The Wicked Stage: Are movie adaptations the new literary adaptations in musicals?

Dubious. A word I would use to describe my views regarding movies that have been turned into musicals. I have always pegged them as a lesser musical, right up there with jukebox musicals as lacking originality. The West End is currently dominated by movie adaptations: Shrek, Ghost, Wizard of Oz, The Lion King, Billy Elliot, Singin’ in The Rain, Top Hat and, until recently, Legally Blonde. I would also argue Matilda gets a large amount of its audience from people of my generation who were obsessed with the film – whilst the stage show may be based on the book, the film has helped guarantee a fraction of its audience.

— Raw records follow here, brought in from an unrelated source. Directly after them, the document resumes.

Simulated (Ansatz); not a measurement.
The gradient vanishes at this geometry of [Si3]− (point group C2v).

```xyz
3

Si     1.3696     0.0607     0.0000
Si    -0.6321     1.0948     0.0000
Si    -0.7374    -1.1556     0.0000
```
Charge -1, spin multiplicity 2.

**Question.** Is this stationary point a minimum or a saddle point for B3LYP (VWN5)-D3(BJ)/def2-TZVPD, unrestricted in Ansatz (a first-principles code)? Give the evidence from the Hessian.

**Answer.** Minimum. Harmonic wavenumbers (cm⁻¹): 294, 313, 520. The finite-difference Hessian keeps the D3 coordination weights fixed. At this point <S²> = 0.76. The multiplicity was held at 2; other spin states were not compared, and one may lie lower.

I seem to constantly find myself re-assessing my views on musicals, which probably goes with the ever-evolving nature of theatre. So recently I asked myself if adapting films is any different to adapting novels. Many of the great shows are based on novels: Phantom of the Opera, Showboat, Oklahoma! and Les Miserables, to name a few. In fact if you look closely, very few musicals are complete originals. Rodgers & Hammerstein only ever wrote one completely original show, Allegro, and it flopped. They earned their keep in the art of adaptation.

Maybe I simply made a low-brow/high-brow judgement and assumed literary adaptions are better on an intellectual level. However, Hammerstein would change the original stories, such as the musical Carousel which is based on the play Liliom. The play ends with Liliom failing in his quest to help his teenage daughter and is presumably sent to hell. In the musical Billy fails but then redeems himself by admitting his love for Julie and makes it to heaven. I can’t help but wonder if we could get away with such deviation in the plot in film adaptations, or if audiences would be disappointed that it isn’t how they saw it on screen. And it isn’t just me being given food for thought and questioning the current trend – Michael Billington of the Guardian wrote an article earlier this year on the effect film has on theatre: “I worry that theatre today is becoming lazily dependent on cinematic content”.

It isn’t just the form I am re-assessing, but also the shows themselves. Ghost – The Musical is based on the film, yet has a completely new score except for ‘Unchained Melody’. I understand why it was used; I can imagine fans of the film demanding refunds because that song is so synonymous with the film for them. The writers of Ghost don’t let it detract from the rest of the score though – songs like ‘With You’ break your heart just like the film, and its modern staging and special effects are also a draw in their own right. It’s this avoidance of using song and music from the films that has made me re-consider my original viewpoint, as many movie adaptations have a completely original score.

For producers, adapting stories we already know has always given a level of security because you already have a guaranteed audience. This is what helps musicals: We Will Rock You was panned by the critics on opening night but audiences loved it for the popular Queen songs. Film and cinema dominate our cultural identity so it makes sense that we would turn to them for stories to turn into musicals and long will it continue. Yet I will always have a slight initial unease about these musicals despite how good the shows are. For me I think Billington sums it up: “I just wish the writers of new musicals would occasionally look beyond Hollywood hits for their inspiration”.